Friday, November 24, 2017

Echeverri's Palace

For the past several years, I've spent a few summer weeks in the Lower East Side working on a festival for Clubbed Thumb theater company. Around the corner, at Avenue B and East 4th St., stands this distinctive building. I finally got around to drawing it this summer, and then discovered the great story behind it.

















































This Village Voice article by Jess McHugh from 2016 tells the story. The building is owned by Antonio Echeverri, a Colombian immigrant who worked numerous jobs including maintaining buildings and saved for 20 years before purchasing this property in 1992. It was dilapidated, infested with vermin and drug dealers, and close to being condemned. Echeverri rehabilitated the building himself. "Now it's a palace. It's a paradise," he says in the article. Echeverri repaints the facade every five years, and is continually working on the building. Even the tree encasements on the sidewalk are in this distinctive style. “Every mind is its own world. I like to see things that are different from my everyday surroundings. I don’t like plain brick.”

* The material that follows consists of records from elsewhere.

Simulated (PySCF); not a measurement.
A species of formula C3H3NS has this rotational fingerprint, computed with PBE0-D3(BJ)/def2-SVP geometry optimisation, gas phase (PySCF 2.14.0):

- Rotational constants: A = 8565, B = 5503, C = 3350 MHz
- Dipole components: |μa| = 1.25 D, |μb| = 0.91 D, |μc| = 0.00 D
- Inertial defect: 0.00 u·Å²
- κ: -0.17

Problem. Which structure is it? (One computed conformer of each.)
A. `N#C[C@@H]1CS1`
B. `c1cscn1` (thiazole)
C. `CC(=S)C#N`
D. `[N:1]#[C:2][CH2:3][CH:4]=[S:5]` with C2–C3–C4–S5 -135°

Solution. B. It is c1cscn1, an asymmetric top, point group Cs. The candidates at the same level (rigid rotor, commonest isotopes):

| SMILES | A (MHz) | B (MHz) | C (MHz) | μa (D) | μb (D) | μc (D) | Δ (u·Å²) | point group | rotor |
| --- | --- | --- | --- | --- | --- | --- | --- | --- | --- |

Not only did he do the renovation himself, but he even mixes the paint himself, and casts the concrete ornamental sculptures himself, as seen on the East 4th Street entrance.


















































This creative attention to detail extends to the interior, a bit of which you can see in that Voice article. I'd love to get a look inside someday. 

“It gives me joy to see that people come by to admire the building, especially the door,” Echeverri says. “The door has stars, the sun and moons on it. We’re all part of the same universe, and the door is where I capture mine.”